It feels almost indulgent to celebrate the Spring Equinox- also known as the Vernal Equinox- this year being as much of the US had no winter to speak of, but it still marks markedly improved weather to come for those of us in winter-having states… as well as more opportunities for Sangria at sunset! (And also, I always celebrate March 20th, the best day of the whole year.)
The Spring Equinox is not actually a date, so much as a time- the event itself occurred at 05:14 this morning. Technically, the term “equinox” can be broken down into Latin, meaning roughly “equal night,” and is an astronomical event when the sun’s axis is perfectly aligned over the equator. The Spring Equinox’s autumnal equivalent always occurs on September 22nd, and marks the darker half of the year, when nights are longer weather colder. (Unless you live in Australia, where it is like, the opposite, or something.)
Given that until the last few centuries or so, humanity was rather superstitious, such a momentous astronomical event is of course imbued with many (mostly false) traditions and beliefs. Many Earthlings believe that balancing eggs, brooms or other difficult to balance items is easier on this day, but alas, that’s down to confirmation bias.

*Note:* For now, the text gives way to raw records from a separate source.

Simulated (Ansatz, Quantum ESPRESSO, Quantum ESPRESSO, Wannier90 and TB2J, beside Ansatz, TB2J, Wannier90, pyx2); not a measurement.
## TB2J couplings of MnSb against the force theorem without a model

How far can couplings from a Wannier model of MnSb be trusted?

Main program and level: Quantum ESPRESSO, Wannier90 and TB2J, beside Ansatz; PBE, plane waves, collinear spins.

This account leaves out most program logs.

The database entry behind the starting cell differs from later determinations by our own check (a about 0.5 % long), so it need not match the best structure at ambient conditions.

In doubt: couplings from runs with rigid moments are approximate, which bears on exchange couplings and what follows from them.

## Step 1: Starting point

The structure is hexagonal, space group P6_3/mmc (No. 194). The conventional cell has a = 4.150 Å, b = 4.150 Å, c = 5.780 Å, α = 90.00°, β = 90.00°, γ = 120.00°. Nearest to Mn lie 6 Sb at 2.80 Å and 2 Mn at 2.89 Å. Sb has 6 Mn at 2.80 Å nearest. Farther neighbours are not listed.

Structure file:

Earthsky.com explains that while our ancestors may not have as fully understood the meaning of the Spring Equinox and its counterpart, there have always been observable phenomena linked with the day:
“If they thought in terms of four directions, they might also have learned a fact of nature that occurs whenever there’s an equinox – whenever the sun crosses the celestial equator. Since the celestial equator intersects the horizon at due east and due west, the sun rises due east and sets due west on the day of the equinox, as seen from everywhere on the globe.”
Notably, scientists now are trying to get the terms widely accepted to be “March Equinox” and “September Equinox” rather than “Spring Equinox” and “Autumnal Equinox” to avoid “Northern hemisphere bias,” which exists- are you looking forward to longer days?